New Zealanders are calling for authorities to restrict the pillaging of the country’s rockpools and shorelines, amid fears that a taste for shellfish, limpets, octopuses and barbecued starfish is disrupting ecosystems and driving some species toward extinction.
Around the North Island, local groups and iwi (Māori tribes) have been lobbying for temporary bans on gathering from rockpools and shorelines, with claims people have been indiscriminately harvesting bucketfuls of creatures and barbecuing them on the beach.

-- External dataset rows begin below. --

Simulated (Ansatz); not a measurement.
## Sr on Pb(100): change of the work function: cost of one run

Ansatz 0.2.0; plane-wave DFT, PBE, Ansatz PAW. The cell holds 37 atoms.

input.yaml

“The rockpools used to be full of anemones and shrimp and all sorts of sea creatures, teeming with crabs and starfish, but now there’s virtually nothing,” said Mary Coupe, leader of advocacy group Save the Rock Pools Committee, which has been campaigning for greater restrictions on rockpool harvesting in the Omaha region, about 75km north of Auckland.
Coupe says she frequently sees large groups equipped with “hammers, wire, screwdrivers, you know, just taking anything off the rockpools … bowls of starfish and periwinkles, bowls of limpets, absolutely all sorts,” she said.
New Zealand has long-held traditions of gathering seafood, but some shoreline populations are under stress, facing combined pressure from over-harvesting, dredging and pollution.
The most recent scallop survey by the National Institute of Water and Atmospheric Research (Niwa) indicated 93% of the Hauraki Gulf’s harvest-size scallop population disappeared in the decade to 2021. The 2020 State of the Gulf report found that kōura (crayfish) were functionally extinct in some areas, and recorded a universal decline cockle populations.
A number of iwi around the country share concerns that the rockpools and foreshores will be emptied for future generations, and are calling for rahui – a traditional practice of banning the gathering of certain foods to allow populations to replenish.
On Waiheke Island, Herearoha Skipper, a trustee of Ngāti Pāoa Iwi trust, wrote to government asking for enforcement of a rahui. “We believe if nothing is done urgently our mātaitai [shellfish], our kaimoana [seafood] beds will not only be severely depleted, but will reach the point of collapse,” she writes.
The tribe’s elders have witnessed this loss over recent decades, she says, describing once-rich bays where crayfish are now regarded as functionally extinct, scallop beds destroyed by dredging and over-harvesting, emaciated mussels and disappearing pāua.
“Within a century, the coastal water surrounding Waiheke … has been decimated and is near total collapse. My mokopuna [grandchildren] will not have the same experiences I had as a child growing up on Waiheke, in which the kaimoana [seafood] was our main food source,” says.
The tribe is calling for urgent action “so that future generations would not suffer the catastrophic loss of cultural practice, biodiversity and ecosystem collapse we are faced with today”.
In the Coromandel region, Ngāti Hei also petitioned for a rahui, saying: “Urgent action is required before scallop beds become so diminished that generations yet unborn will not even know the area was once not so long ago abundant with scallops.”
While rahui requests were granted in the Coromandel and Waiheke, Coupe’s petition was turned down, as the government said it failed represent local iwi. Ngāti Manuhiri chief executive Nicola McDonald told Stuff the that the trust was making its own application for a ban.
Marine scientist and associate professor Candida Savage said shellfish were often crucial for entire shoreline ecosystems. “Shellfish play a critical role in the health of the estuaries,” she said. Preserving them was “of prime benefit to humans but also for other organisms in these estuaries and inlets”.
Some shorelines and shellfish were under pressure from multiple threats, Savage said – heatwaves could cause mass die-offs, farm or industrial pollution could hurt their health, and large numbers of people harvesting could also place them under threat.
“Individual stressors might not be so great, but collectively with a whole group of people doing that repeatedly, that can cause a decline in populations.” Even when bans are instituted, Savage said, “to restore these populations if they are lost or if they’ve significantly declined, it’s quite a long-term process”.